File Read and Write in Python

What Is a File?

At its core, a file is a contiguous set of bytes used to store data. This data is organized in a specific format and can be anything as simple as a text file or as complicated as a program executable. In the end, these byte files are then translated into binary 1 and 0 for easier processing by the computer.

How are files created?

A file is created using a computer software program. For example, to create a text file you would use a text editor, to create an image file you would use an image editor, and to create a document you would use a word processor.

File extensions and file types

There are millions of files used with computers today that are identified either by the file extension or the file’s data. For example, the extensions for image files in Windows are ‘.jpg’, ‘.png’, ‘.gif’, etc. In new versions of Windows, the file extensions are hidden by default. If the file extensions are hidden, you can also get a general understanding of the type of file by looking at the Type column.

Illegal characters for filename

With most operating systems, the below characters are considered illegal and cannot be used. Trying to create a file with these characters in the file name would generate an error or make the file inaccessible.

\ / : * ? ” < > |

Let’s say I wanted to access the tangent-circles file, and my current location was in the same folder as Python-Turtle-EN. In order to access the file, I need to go through the path folder and then the Session-9_File-Read-and-Write folder, finally arriving at the tangent-circles file. The Folder Path is Python-Turtle-EN/Session-9_File-Read-and-Write/. The File Name is tangent-circles. The File Extension is .png. So the full path is Python-Turtle-EN/Session-9_File-Read-and-Write/egg_rings.png.

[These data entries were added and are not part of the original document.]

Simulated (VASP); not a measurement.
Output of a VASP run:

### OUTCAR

Now my current location or current working directory (cwd) is in the Session-9_File-Read-and-Write folder of our example folder structure. Instead of referring to the tangent-circles.png by the full path of Python-Turtle-EN/Session-9_File-Read-and-Write/tangent-circles.png, the file can be simply referenced by the file name and extension egg_rings.png.

/
│
├── /Python-Turtle-EN
|   │
|   ├── Session-9_File-Read-and-Write\  ← Your current working directory (cwd) is here
|   │   └── tangent-circles.png  ← Accessing this file
|   │
|   └── hsl_color.txt
|
└── egg_rings.png

But what about hsl_color.txt? How would you access that without using the full path? You can use the special characters double-dot (..) to move one directory up. This means that ../hsl_color.txt will reference the hsl_color.txt file from the directory of Session-9_File-Read-and-Write:

/
│
├── Python-Turtle-EN/  ← Referencing this parent folder
|   │
|   ├── Session-9_File-Read-and-Write/  ← Current working directory (cwd)
|   │   └── tangent-circles.png
|   │
|   └── hsl_color.txt  ← Accessing this file
|
└── egg_rings.png

The double-dot (..) can be chained together to traverse multiple directories above the current directory. For example, to access egg_rings.png from the Session-9_File-Read-and-Write folder, you would use ../../egg_rings.png.

from matplotlib import image
from matplotlib import pyplot as plt
%matplotlib inline
im1 = image.imread('tangent-circles.png')
im2 = image.imread('../black-bear.png')
im3 = image.imread('../../egg-rings.png')
fig, axs = plt.subplots(1,3, figsize=(15, 10))
axs[0].imshow(im1)
axs[1].imshow(im2)
axs[2].imshow(im3)
plt.show()

File Paths

When you access a file on an operating system, a file path is required. The file path is a string that represents the location of a file. It’s broken up into three major parts:

  • Folder Path: the file folder location on the file system where subsequent folders are separated by a forward slash / (Unix) or backslash \ (Windows)
  • File Name: the actual name of the file
  • Extension: the end of the file path pre-pended with a period (.) used to indicate the file type
/
│
├── Python-Turtle-EN/
|   │
│   ├── Session-9_File-Read-and-Write/
│   │   └── tangent-circles.png
│   │
│   └── hsl_color.txt
|
└── egg_rings.png

Line Endings

One problem often encountered when working with file data is the representation of a new line or line ending. The line ending has its roots from back in the Morse Code era, when a specific pro-sign was used to communicate the end of a transmission or the end of a line.

Later, this was standardized for teleprinters by both the International Organization for Standardization (ISO) and the American Standards Association (ASA). ASA standard states that line endings should use the sequence of the Carriage Return (CR or \r) and the Line Feed (LF or \n) characters (CR+LF or \r\n). The ISO standard however allowed for either the CR+LF characters or just the LF character.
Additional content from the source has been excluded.